Headlines, Latin America & the Caribbean

EL SALVADOR: Left Is Clear Favourite, But Die Not Yet Cast

SAN SALVADOR, Mar 12 2009 (IPS) - The campaign for next Sunday’s presidential elections in El Salvador wrapped up at midnight Wednesday, muddied by complaints of irregularities and fear mongering propaganda that could influence the outcome.

Although opinion polls and the feeling on the street indicate that Mauricio Funes, the candidate of the leftwing Farabundo Martí National Liberation Front (FMLN), is the clear favourite, the die is not yet cast, historian Raymundo Calderón, dean of the faculty of science and humanities at the University of El Salvador, told IPS.

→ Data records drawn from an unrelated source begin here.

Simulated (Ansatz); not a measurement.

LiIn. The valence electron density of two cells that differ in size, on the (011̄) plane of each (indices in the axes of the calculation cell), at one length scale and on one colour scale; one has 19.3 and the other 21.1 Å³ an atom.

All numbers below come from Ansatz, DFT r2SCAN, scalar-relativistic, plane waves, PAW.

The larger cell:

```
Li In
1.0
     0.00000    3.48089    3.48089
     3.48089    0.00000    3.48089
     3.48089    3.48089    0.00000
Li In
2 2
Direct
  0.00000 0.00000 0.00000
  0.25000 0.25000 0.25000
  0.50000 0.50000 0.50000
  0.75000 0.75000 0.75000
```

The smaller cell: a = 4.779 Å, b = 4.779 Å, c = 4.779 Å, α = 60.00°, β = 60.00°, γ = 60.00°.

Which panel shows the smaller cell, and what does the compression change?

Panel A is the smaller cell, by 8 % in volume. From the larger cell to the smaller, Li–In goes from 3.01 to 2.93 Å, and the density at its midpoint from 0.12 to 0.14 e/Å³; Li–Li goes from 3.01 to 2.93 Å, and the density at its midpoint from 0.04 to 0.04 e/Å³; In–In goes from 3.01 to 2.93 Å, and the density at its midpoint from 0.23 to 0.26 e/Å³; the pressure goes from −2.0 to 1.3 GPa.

Calderón said the fear campaign waged by the rightwing Nationalist Republican Alliance (ARENA), which has governed the country since 1989, against a possible triumph by the FMLN, a former guerrilla movement, could tip the balance in favour of governing party candidate Rodrigo Ávila.

ARENA’s campaign slogan is “I Will Not Hand Over My Country”.

The professor cited television programmes in which it has been repeatedly stated that if the FMLN wins, El Salvador will fall under the influence of Venezuela’s firebrand leftist leader Hugo Chávez. He also pointed to images that have saturated the media and the streets, including fake photos showing Funes alongside Chávez.

Funes urged the 150,000 supporters who showed up at the FMLN final campaign rally last weekend to “defend the vote” and report any irregularities – an allusion to the ruling party’s alleged practice of paying foreigners, mainly from other Central American countries, to cast fake ballots in favour of ARENA, as denounced in the January municipal and legislative elections.


The leftwing candidate also blasted Ávila for refusing to engage in a debate on a Mar. 5 programme organised by the CNN television news network.

“We will build a government of national unity; change is urgently needed,” Funes, a veteran television broadcaster and talk show host, told his followers on Avenida Juan Pablo II, a main artery that cuts across the capital from east to west.

ARENA’s final rally drew around 50,000 people to the Cuscatlán stadium, where Ávila offered support to those who are “overwhelmed” by economic problems.

“To me it is unacceptable that there are families who do not have electricity and running water, and that there are still adults who can’t read in El Salvador,” said the candidate, a former National Civil Police chief, who hopes to win a fifth consecutive term for ARENA.

Ávila, the president of ARENA, urged voters to “defend our system of freedoms and defeat the prospect of becoming just another pawn in the totalitarian delirium of Hugo Chávez.”

In a survey carried out Feb. 1-15 by the University Institute of Public Opinion (IUDOP), 49.3 percent of respondents said they would vote for Funes, against 31.7 percent who favoured Ávila – a 17.6 percent lead. However, 14.3 percent did not say who they planned to vote for.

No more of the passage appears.